Chapter 14 Speed: Thinking in Vectors

R is interpreted at runtime, making it relatively slow compared to compiled or semi-compiled languages such as C++ or Java. To compensate for that, most functions are implemented in a faster language (often C++) and R just calls these functions to do the job. If this feature is exploited well, R might turn out to be actually quite fast.

In this section we will discuss how to make R code run fast by thinking in vectors (or matrices) rather than loops. If you are familiar with other programming languages this may feel strange at first. And if you are new to programming know at least this: it is an R thing.

14.0.1 Loops are slow

To measure the benefit of thinking in vectors, let us first introduce a way to measure execution time. This is done using the function system.time().

> system.time(runif(10^6))
   user  system elapsed 
  0.018   0.002   0.020

The function system.time() returns three measures of time:

The total user time the CPU spent on the task.
The total system time the CPU spent on the task.
The total time that elapsed from start to end.

Usually, the elapsed time is much larger than the CPU time as the CPU is also used by other processes on the system or may need to wait for some data to be loaded. The difference between the user and system time is a bit arbitrary and OS specific, but that is not of concern here.

What is of concern, is that generating $10^{6}$ random numbers using a for loop will be much slower than the runif(10^6) call above, regardless of the measure used:

> getRand <- function(n){
+   x <- numeric(n)
+   for(i in 1:n){
+     x[i] <- runif(1)
+   }
+ }
> system.time(getRand(10^6))
   user  system elapsed 
  2.326   0.377   2.725

Why is that? It is not due to the random number generation per se as both calls generate $10^{6}$ of those. Instead, the difference is due to R intrinsics: the for loop makes $10^{6}$ calls to the function runif(), while in the first case there is a single call. And in many cases, function calls are much slower than the actual mathematical problem to solve.

Here is another example.

> x <- runif(10^6)
> system.time(x*x)
   user  system elapsed 
  0.001   0.000   0.002 
> system.time(for(i in seq_along(x)){x[i]*x[i]})
   user  system elapsed 
  0.039   0.000   0.039

You might be tempted to think that the loop version also needs to increment the variable i. However, any implementation of the piece-wise product x*x will also need to do that. The difference is therefore only whether this happends in R or “inside” the function, i.e. in a faster language.

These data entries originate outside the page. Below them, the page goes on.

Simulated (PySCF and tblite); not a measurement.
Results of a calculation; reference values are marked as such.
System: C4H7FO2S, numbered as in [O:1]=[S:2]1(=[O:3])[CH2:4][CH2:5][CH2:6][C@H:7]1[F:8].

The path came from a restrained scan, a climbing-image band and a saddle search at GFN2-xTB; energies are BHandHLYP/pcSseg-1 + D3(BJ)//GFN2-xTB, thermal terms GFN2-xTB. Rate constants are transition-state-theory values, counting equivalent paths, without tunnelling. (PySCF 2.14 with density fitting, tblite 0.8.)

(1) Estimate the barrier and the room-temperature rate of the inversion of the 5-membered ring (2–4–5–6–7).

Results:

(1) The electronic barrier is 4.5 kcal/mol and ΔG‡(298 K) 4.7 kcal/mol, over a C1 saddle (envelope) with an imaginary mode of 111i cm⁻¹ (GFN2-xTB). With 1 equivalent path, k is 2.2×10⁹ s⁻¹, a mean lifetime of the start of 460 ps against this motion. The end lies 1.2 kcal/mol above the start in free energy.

What that means for us as programmers: avoid loops in R whenever possible. Instead, try to execute commands on whole vectors (or matrices).

Since many R functions take vectors as arguments, this possible for many cases by just being a little creative. Here is an example to generate a 10x1000 matrix of 10 data sets (rows) that are all drawn from a normal distribution but with means 0, 1, …, 9 and standard deviations 1, 2, …, 10.

> X <- matrix(rnorm(10*1000, mean=rep(0:9, 1000), sd=rep(1:10, 1000)), nrow=10)
> mean(X[2,])
[1] 1.044023
> sd(X[5,])
[1] 4.858478

The trick here is to provide the matching mean and sd for each element of the matrix in one call, rather than using a loop. So, let’s be creative!

14.0.2 Exercises: Loops are slow

See Section 18.0.36 for solutions.

A particularly expensive function is exp(). Generate a vector $x$ of $10^{6}$ uniform random numbers $x_{i} \sim U (0, 1)$ to see how much slower exp(x) is compared to x+x when these functions were called on the entire vector.
Write a function that takes a vector and returns its sum $\sum_{i} x_{i}$ using a for loop. Time your function using the same vector $x$ from above and compare it to using sum(x).
Write a function similar to that above to calculate $\sum_{i} \exp (x_{i})$ using a for loop. Is it much slower than the function returning just the sum from the question above?
Generate a 100x10 matrix with 100 data sets (columns) each drawn from a Poisson distribution but with different $λ = 1, 2, \dots, 10$ (one per column).